With another mango season approaching, some stakeholders in Hanover are lamenting the fact that the perennial problem of millions of pounds of the fruit going to waste will be repeated this year as there are no agro-processing facilities in the parish.

The stakeholders are further peeved that the Ministry of Industry, Commerce, Agriculture and Fisheries' plan to foster the establishment of post-harvest facilities in the parish has still not taken place.

"For this year, looking at the potential for mango, we have so much blossoms and there will be so many mangoes in abundance, yet we have no plan in the near future to have a processing plant in Hanover," farmer Donald Campbell told The Sunday Gleaner.

MISSED OPPORTUNITY

"Personally, I think the opportunity has been missed. I don't know if we have the leadership in the parish looking in that direction, because over the years we have become accustomed to the same old, same old.

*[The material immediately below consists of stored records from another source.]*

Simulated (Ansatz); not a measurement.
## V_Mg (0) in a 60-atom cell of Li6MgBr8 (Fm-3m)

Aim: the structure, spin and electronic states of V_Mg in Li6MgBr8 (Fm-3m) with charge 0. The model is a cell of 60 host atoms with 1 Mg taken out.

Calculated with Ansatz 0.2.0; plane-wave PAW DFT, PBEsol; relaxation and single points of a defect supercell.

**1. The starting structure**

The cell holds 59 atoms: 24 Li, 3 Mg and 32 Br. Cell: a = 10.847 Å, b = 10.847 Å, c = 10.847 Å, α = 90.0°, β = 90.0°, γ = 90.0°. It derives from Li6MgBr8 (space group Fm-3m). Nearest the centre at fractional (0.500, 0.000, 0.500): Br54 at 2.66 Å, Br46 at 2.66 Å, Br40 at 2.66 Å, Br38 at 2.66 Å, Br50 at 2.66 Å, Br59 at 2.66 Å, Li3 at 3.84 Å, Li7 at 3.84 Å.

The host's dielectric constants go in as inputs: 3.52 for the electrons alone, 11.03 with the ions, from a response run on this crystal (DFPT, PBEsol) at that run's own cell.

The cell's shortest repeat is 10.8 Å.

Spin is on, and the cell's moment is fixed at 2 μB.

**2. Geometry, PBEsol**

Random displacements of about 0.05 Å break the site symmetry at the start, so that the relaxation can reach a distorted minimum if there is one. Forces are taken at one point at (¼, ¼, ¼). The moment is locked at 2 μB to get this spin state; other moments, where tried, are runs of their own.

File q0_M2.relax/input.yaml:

"It is a shame to know that we have so many things going to waste and you have the schools selling children this huge amount of sodas and bag juice, when we could have the children benefiting from a juice factory. It is a shame to know that we don't have a place for turmeric, just like you have the old cocoa factory in Lucea gone to ruins. Turmeric is one of the produce that goes out of the parish for little or nothing," added Campbell.

The agriculture ministry, which spearheaded Jamaica's 2013 Food and Nutrition Security Policy, had promised that the Government would promulgate value-added production through, among other things, "the construction and operation of critical infrastructure" such as post-harvest facilities, abattoirs, cold storage, packing houses with cold and ambient temperature storage, through strategic public-private sector partnerships.

According to Campbell, this could have been achieved by retrofitting empty factory buildings, which are scattered across Lucea.

"Right through the year things could be going on. We have a lot of ackee, breadfruit, plum, ginger, turmeric, a lot of guava, and we have apples going to waste. So this would go a far way in breaking the back of unemployment, even if we have just a centralised location in Lucea where everybody can take their stuff," argued Campbell.

"Persons reap the mangoes, breadfruit or the yam and go to the market and sell them. People from St Ann and Montego Bay, St James, come and buy mangoes in Hanover to go and sell. They buy them sometimes for little or nothing," said Campbell.

He added: "If we want to grow by five per cent in five years, these are the things that would help top push growth, the very small things at the bottom. It is not necessarily the big things that will help to push growth. Use the things that we can get here, that we don't have to get raw materials outside the country."

DIALOGUE NEEDED

Executive director of the Hanover Educational Institute, Angela Haye, said dialogue and a partnership involving the elected representatives, the communities and the Govern-ment is necessary if Hanover is to really benefit from its natural resources.

"The parish of Hanover is probably the most fruitful place in Jamaica. We have mangoes, breadfruit, ackee and all the wonderful fruits that are basically going to waste each year. I have been hearing about agro-processing since I returned home now for 17 years.

"I thought by now the respective governments would have put things in place for this to be a reality for the people of the parish," said Haye.

"Based on my observation, Hanover is far poorer now than it was 17 years ago. Some of it has to do really and truly with poor political representation. Another aspect is poor education in terms of not just academics but economy, processes and importance of value-added products and their benefit to the people of the parish.

"That sort of education has fallen through the cracks. The majority of persons don't know the importance of heading into that direction," added Haye.

"We need to really as a people sit down with the political representatives, with the powers that be, to find out how we can make this wonderful dream that I have been hearing about for the past 17 years a reality. It takes the will of the Government and the will of the people," declared Haye.